Introduction
The process of collecting information from a website (or websites) is often referred to as either web scraping or web crawling. Web scraping is the process of scanning a webpage/website and extracting information out of it, whereas web crawling is the process of iteratively finding and fetching web links starting from a URL or list of URLs. While there are differences between the two, you might have heard the two words used interchangeably. Although this article will be a guide on how to scrape information, the lessons learned here can very easily be used for the purposes of 'crawling'.
Hopefully I don't need to spend much time talking about why we would look to scrape data from an online resource, but quite simply, if there is data you want to collect from an online resource, scraping is how we would go about it. And if you would prefer to avoid the rigour of going through each page of a website manually, we now have tools that can automate the process.
I'll also take a moment to add that the process of web scraping is a legal grey area. You will be steering on the side of legal if you are collecting data for personal use and it is data that is otherwise freely available. Scraping data that is not otherwise freely available is where stuff enters murky water. Many websites will also have policies relating to how data can be used, so please bear those policies in mind. With all of that out of the way, let's get into it.
For the purposes of demonstration, I will be scraping my own website and will be downloading a copy of the scraped data. In doing so, we will:
- Set up an environment that allows us to be able to watch the automation if we choose to (the alternative is to run this in what is known as a 'headless' browser - more on that later);
- Automating the visit to my website;
- Traverse the DOM;
- Collect pieces of data;
- Download pieces of data;
- Learn how to handle asynchronous requests;
- And my favourite bit: end up with a complete project that we can reuse whenever we want to scrape data.
Now in order to do all of these, we will be making use of two things: Node.js, and Puppeteer. Now chances are you have already heard of Node.js before, so we won't go into what that is, but just know that we will be using one Node.js module: FS (File System).

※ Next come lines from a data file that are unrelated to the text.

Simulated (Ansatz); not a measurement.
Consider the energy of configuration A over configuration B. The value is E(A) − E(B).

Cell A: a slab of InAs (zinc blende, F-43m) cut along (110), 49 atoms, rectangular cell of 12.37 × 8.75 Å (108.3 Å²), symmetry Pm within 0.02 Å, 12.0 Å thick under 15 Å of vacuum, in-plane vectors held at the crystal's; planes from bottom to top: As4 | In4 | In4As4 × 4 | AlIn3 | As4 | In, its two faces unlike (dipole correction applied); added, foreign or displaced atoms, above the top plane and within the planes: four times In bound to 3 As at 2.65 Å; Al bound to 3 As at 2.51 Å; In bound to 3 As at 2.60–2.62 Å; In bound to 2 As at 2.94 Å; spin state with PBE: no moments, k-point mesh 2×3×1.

Let's briefly explain what Puppeteer is.
Puppeteer
Puppeteer is a Node library which provides a high-level API to control Chrome or Chromium over the DevTools Protocol. Most things that you can do manually in the browser can be done using Puppeteer. The Puppeteer website provides a bunch of examples, such as taking screenshots and generating PDFs of webpages, automating form submission, testing UI, and so on. One thing they don't expressly mention is the concept of data scraping, likely due to the potential legal issues mentioned earlier. But as it states, anything you can do manually in a browser can be done with Puppeteer. Automating those things means that you can do it way, way faster than any human ever could.
This is going to be your new favourite website: https://pptr.dev/ Once you're finished with this article, I'd recommend bookmarking this link as you will want to refer to their API if you plan to do any super advanced things.
Installation
If you don't already have Node installed, go to https://nodejs.org/en/download/ and install the
relevant version for your computer. That will also install something called npm, which is a package
manager and allows us to be able to install third party packages (such as Puppeteer). We will then
go and create a directory and create a package.json by typing npm init
inside of the directory.
Note: I actually use yarn instead of npm, so feel free to use yarn if that's what you prefer. From
here on, we are going to assume that you have a basic understanding of package managers such as
npm/yarn and have an understanding of Node environments. Next, go ahead and install Puppeteer by
running npm i puppeteer
or yarn add puppeteer
.
Directory Structure
Okay, so after running npm init
/yarn init
and installing puppeteer, we currently have a
directory made up of a node_modules folder, a package.json and a package-lock.json. Now
we want to try and create our app with some separation of concerns in mind. So to begin with, we'll
create a file in the root of our directory called main.js. main.js will be the file that we
execute whenever we want to run our app. In our root, we will then create a folder called api.
This api folder will include most of the code our application will be using. Inside of this api
folder we will create three files: interface.js, system.js, and utils.js.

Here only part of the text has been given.